Every HTTP request that ExAtlas makes emits a :telemetry event, so you can wire the library into your existing metrics pipeline without writing provider-specific code.

Events

[:ex_atlas, <provider>, :request]

Emitted after every REST, runtime, or GraphQL call.

Measurements:

KeyTypeValue
statusintHTTP status code

Metadata:

KeyTypeValue
apiatom:management / :runtime / :graphql
methodatom:get / :post / :delete / ...
urlstringFull request URL

[:ex_atlas, :fly, :token, :acquire] (span)

:start / :stop / :exception events around every ExAtlas.Fly.Tokens.get/1 call. Measure cache-hit rate, CLI acquisition latency, and resolution failures.

:stop metadata:

KeyTypeValue
appstringFly app name
sourceatom:ets / :storage / :config / :cli / :manual / :none (resolution failed)
acquireratom:facade (cross-process ETS fast-path hit) / :app_server (slow path or coalesced)

Measurements follow the standard :telemetry.span/3 shape (system_time on :start, duration + monotonic_time on :stop).

Reading source + acquirer together

  • source: :ets, acquirer: :facade — pure fast-path cache hit. No mailbox round-trip. This is what you want for the vast majority of requests once caches are warm.
  • source: :ets, acquirer: :app_servercoalescing success. The caller entered the AppServer mailbox, and by the time handle_call ran, a concurrent first-mover had already filled ETS. Mostly seen during cold-start thundering herds; proves the per-app serialization is coalescing CLI calls.
  • source: :cli, acquirer: :app_server — first-in-line caller doing the actual fly tokens create readonly work. One of these per app per cold start (plus expiries).
  • source: :storage, acquirer: :app_server — ETS empty but DETS storage had a valid token. Expect a burst of these right after VM restart.
  • source: :none, acquirer: :app_server — full resolution chain miss. Worth alerting on if sustained.

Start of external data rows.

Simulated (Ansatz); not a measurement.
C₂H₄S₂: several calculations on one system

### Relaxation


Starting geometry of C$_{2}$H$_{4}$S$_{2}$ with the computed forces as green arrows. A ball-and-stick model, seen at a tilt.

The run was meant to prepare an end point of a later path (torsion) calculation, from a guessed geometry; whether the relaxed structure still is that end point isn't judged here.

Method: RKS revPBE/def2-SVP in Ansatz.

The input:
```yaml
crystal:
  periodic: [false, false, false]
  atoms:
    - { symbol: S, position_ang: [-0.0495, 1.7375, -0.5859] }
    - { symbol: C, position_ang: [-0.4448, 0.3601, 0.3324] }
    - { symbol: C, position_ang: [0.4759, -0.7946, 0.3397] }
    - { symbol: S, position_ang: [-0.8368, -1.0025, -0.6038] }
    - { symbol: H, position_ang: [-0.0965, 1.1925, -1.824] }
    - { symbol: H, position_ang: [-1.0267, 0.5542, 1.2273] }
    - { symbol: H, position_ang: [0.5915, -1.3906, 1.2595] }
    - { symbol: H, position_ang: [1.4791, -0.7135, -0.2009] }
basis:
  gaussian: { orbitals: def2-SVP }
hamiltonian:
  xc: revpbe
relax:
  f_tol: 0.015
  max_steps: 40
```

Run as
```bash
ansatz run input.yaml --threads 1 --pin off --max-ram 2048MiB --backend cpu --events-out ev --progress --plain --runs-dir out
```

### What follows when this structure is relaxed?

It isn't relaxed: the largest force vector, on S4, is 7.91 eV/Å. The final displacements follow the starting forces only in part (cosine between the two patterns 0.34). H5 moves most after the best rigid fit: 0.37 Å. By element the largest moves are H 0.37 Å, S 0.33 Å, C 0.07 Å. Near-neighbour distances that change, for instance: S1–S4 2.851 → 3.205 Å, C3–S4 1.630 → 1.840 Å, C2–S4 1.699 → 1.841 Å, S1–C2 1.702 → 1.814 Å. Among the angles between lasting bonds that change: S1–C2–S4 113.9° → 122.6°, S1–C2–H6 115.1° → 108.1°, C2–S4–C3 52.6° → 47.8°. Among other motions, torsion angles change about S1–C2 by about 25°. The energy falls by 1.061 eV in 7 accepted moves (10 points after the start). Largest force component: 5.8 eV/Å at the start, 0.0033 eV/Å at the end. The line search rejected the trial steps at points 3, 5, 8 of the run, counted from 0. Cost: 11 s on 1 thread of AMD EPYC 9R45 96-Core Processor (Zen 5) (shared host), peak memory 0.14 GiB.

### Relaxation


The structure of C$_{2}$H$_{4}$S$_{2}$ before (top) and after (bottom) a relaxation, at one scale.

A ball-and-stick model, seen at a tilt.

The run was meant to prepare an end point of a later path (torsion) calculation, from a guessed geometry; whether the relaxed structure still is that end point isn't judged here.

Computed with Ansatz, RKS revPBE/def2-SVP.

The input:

[:ex_atlas, :fly, :logs, :fetch] (span)

:start / :stop / :exception around ExAtlas.Fly.Logs.Client.fetch_logs/3. Emitted regardless of whether you call fetch_logs/3 directly or go through fetch_logs_with_retry/2.

:stop metadata:

KeyTypeValue
appstringFly app name
statusterm:ok / {:error, reason}
countintNumber of entries returned

Log line content is never included in metadata — Fly log bodies may contain bearer tokens, and we do not want them flowing into a metrics pipeline.

[:ex_atlas, :fly, :deploy, :line] and [:ex_atlas, :fly, :deploy, :exit]

Two events from ExAtlas.Fly.Deploy.stream_deploy/3:

  • :line fires once per non-empty output line. measurements: %{count: 1} so a Counter reporter sums to total lines.
  • :exit fires once when the deploy terminates.

:line metadata:

KeyTypeValue
ticket_idstringThe deploy ticket ID

:exit metadata:

KeyTypeValue
ticket_idstringThe deploy ticket ID
resultterm:ok / {:error, :timeout} / {:error, {:exit_code, N}}

Line content is deliberately excluded — Fly build output can contain bearer tokens.

Wiring into Logger

:telemetry.attach(
  "atlas-http-logger",
  [:ex_atlas, :runpod, :request],
  fn _event, measurements, metadata, _config ->
    Logger.info(
      "ExAtlas → #{metadata.api} #{metadata.method} #{metadata.url}#{measurements.status}"
    )
  end,
  nil
)

Wiring into :telemetry_metrics

defmodule MyAppWeb.Telemetry do
  use Supervisor
  import Telemetry.Metrics

  def metrics do
    [
      # Count requests grouped by provider + status class
      counter("atlas.runpod.request.count",
        event_name: [:ex_atlas, :runpod, :request],
        measurement: :status,
        tags: [:api, :method]
      ),

      # Watch error rates
      counter("atlas.runpod.request.errors",
        event_name: [:ex_atlas, :runpod, :request],
        measurement: :status,
        tags: [:api, :method],
        keep: fn metadata, measurements ->
          measurements.status >= 400
        end
      )
    ]
  end
end

Plug into Grafana / Prometheus / StatsD via whichever reporter you prefer (TelemetryMetricsPrometheus, TelemetryMetricsStatsd, ...).

Event attachment on application start

defmodule MyApp.AtlasTelemetry do
  @events [
    # Provider HTTP requests
    [:ex_atlas, :runpod, :request],
    [:ex_atlas, :fly, :request],
    [:ex_atlas, :lambda_labs, :request],
    [:ex_atlas, :vast, :request],
    # Fly platform ops (spans emit :start + :stop + :exception)
    [:ex_atlas, :fly, :token, :acquire, :start],
    [:ex_atlas, :fly, :token, :acquire, :stop],
    [:ex_atlas, :fly, :logs, :fetch, :start],
    [:ex_atlas, :fly, :logs, :fetch, :stop],
    [:ex_atlas, :fly, :deploy, :line],
    [:ex_atlas, :fly, :deploy, :exit]
  ]

  def attach do
    :telemetry.attach_many(
      "atlas-telemetry",
      @events,
      &__MODULE__.handle/4,
      nil
    )
  end

  def handle(event, measurements, metadata, _config) do
    # Dispatch to your metrics system
  end
end

# lib/my_app/application.ex
def start(_type, _args) do
  MyApp.AtlasTelemetry.attach()
  # ...
end

Orchestrator events

PubSub broadcasts from the orchestrator are covered in the README — subscribe to "compute:<id>" on ExAtlas.PubSub for state-change notifications. These are PubSub messages, not Telemetry events.

If you want Telemetry-style metrics for spawn/terminate counts, wrap ExAtlas.Orchestrator.spawn/1 in your own helper that emits a Telemetry event alongside the call.